Genral purpose Financial Statements Flashcards
Purpose of Balance Sheet
Reports economic resources and obligations as of a specific date.
Assets = Liabilities + Shareholders’ Equity
Order of Items on Balance Sheet
Current Assets Long Term Assets Short term liabilities Long Term liabilities Shareholders’s equity
Presented in order of liquidity (cash at the top)
Current Assets
Assets expected to be used up within one year.
Examples: Cash Inventory Prepaid expenses Accounts Receivable Short term investments
Examples of long-term assets
Property, Plant, and equipment
Investments
Goodwill
Patents
Current liabilities
Liabilities expected to be resolved within one year. Presented in order of maturity, usually starting with accounts payable.
Examples: Accounts payable Short term debt Bonds or dividends payable within the next year Income tax payable Accrued expenses Deferred revenue
Examples of long-term liabilities
Notes payable
Capital lease obligations
Bonds payable (non-current)
Balance Sheet shows what a company has as of what
A certain date, usually December 31.
Current Ratio
Used to evaluate current assets compared to current liabilities. Does the company have enough short term resources to cover their short-term liabilities. You want to see a ratio of at least 1 to show that the company has more current assets than current liabilities.
= Current assets/current liabilities
Quick ratio
More telling version of the current ratio, with inventory taken out of the equation.

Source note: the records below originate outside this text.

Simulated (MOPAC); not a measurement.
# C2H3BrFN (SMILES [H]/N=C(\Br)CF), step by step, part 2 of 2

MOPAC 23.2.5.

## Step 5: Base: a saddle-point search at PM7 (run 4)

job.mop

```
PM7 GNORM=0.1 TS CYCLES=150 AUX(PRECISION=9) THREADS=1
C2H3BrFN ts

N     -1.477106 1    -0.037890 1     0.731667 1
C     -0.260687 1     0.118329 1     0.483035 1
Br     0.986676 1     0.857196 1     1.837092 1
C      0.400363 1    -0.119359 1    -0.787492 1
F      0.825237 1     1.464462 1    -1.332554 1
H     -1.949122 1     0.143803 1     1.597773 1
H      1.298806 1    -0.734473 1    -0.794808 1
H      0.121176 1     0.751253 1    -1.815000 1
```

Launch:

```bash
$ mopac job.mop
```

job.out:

= (Current Assets - Inventory)/ Current Liabilities
Debt to equity ratio
The ratio of what is owed to what is owned
= Total Liabilities/Shareholders’ Equity
Goods that are out on consignment should be included…
In the company’s inventory at their cost.
Money collected in advance for a product will go where
Liabilities section as deferred revenue. The transactions has created a “liability” to provide goods or services to the customer who has now paid in advance.
Gift Cards/gift certificates go where?
Deferred revenue until they are either used and become revenue, or if they expire, they become revenue when they expire.
Income statement
Revenues and expenses are from direct business activities, and gains or losses result from non-business activities such as a manufacturing company selling old equipment.
How is an income statement organized
Show a company’s activities for the year with the end result being net income.
Sales -COGS Gross Income -Selling, General & admin expenses -Depreciation Operating income \+/- Misc. revenue/gains/expenses/losses (interest income, misc. expenses) Income before tax -income tax expense Income from continuing operations \+/- Income from discontinued operations Net income
Multiple Step Income Statement vs Single Step Income Statement
Single step income statement is very simplified and just lumps revenues and gains together and then expenses and losses together, netting the two leaving net income
Multiple step income statement breaks things out so that investors can see gross profit, operating income, and then non-operating revenue/gains/losses separate from operating income, which all together is income from continuing operations. The last item is income from discontinued operations-if there is any- and then finally net income.
Amortization of a discount on a note payable is what?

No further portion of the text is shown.